Thursday, April 8, 2010

Jordan - 11 am Friday Blog Post

With most of these readings, I enjoy taking the authors' often philosophical assertions and examining their implications in the business world. Just as many of our readings point out, like Fredrick Jameson's Cognitive Mapping and Tara McPherson's Liveness, Mobility, and the Web, the development of technology is governed not only by human necessity, but also by economic profitability. The notion of flow in television is a necessary invention in order to prolong the engagement of the viewer with the media and more importantly advertising.

Should the concept of flow, as McPherson explains, really be understood as a means to, "unite the disparate bits of information, advertising, and narrative comprising and evening's television into a seamless whole, establishing a planned sequence which is more important than the individual segments which might seem to categorize TV programming"? McPherson fails to examine how the synthesis of information is influenced largely by capitalism, and that 'planned flow' may be the perversion of a more natural form in order to meet necessary economic demands.

Flow did not emerge as the best way to integrate these bits of information; instead, it emerged as the best way to keep viewers hooked. Each segment, a cliffhanger; each advertisement, a moment of tension or relaxation; each ending, the start of a new beginning. Here, it is the structure of the information that conforms to economic demands and advertising; however, the web, it seems, is a structure above these economic demands for profit. It is actually an engine for ubiquity and an accumulator of information disguised as a productive force and a proliferator of information.

Truthfully, the items that the internet does create to enhance productivity naturally separate themselves from advertising in ways similar to real life. There are no explicit advertisements in the office, in the classroom, or in the library; instead, the advertisements are located between these areas of dynamic attention, mobile pathways, or to areas of static attention where the individual subjects themselves to an event but is not directly incorporated within the event, like sporting events. Web based advertisements will continue to develop forms that are suited to the user's most common mode of interaction with the media in context; and thus, this expectation, this prediction, will influence the future architecture of the web.

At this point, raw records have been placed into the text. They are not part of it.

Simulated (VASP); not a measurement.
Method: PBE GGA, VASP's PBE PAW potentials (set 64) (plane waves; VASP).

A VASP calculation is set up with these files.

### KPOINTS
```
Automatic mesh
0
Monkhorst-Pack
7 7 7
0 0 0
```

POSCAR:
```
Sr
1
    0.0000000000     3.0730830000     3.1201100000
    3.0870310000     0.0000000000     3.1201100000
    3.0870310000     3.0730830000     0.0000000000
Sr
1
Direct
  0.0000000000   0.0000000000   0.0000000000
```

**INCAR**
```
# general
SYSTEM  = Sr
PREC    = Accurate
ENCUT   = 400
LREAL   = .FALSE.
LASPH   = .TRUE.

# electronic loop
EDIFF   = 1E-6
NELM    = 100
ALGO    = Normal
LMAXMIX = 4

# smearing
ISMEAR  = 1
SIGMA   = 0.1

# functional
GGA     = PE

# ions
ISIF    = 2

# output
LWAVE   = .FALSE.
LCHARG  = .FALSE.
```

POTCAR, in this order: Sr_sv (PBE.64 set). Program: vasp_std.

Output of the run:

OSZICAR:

The same way that malls are constructed to force individuals past the maximum number of store fronts by locating escalators in optimal positions, the web will be structured. The same way that an individual advertises a campus event by delivering a short informational message at the beginning of a class as opposed to a billboard on the side of the highway advertising discount furniture, web based advertising will adapt to fit expected behavior in context. The notions of mobility and liveness uncover the relationship between capital and architecture in the digital domain.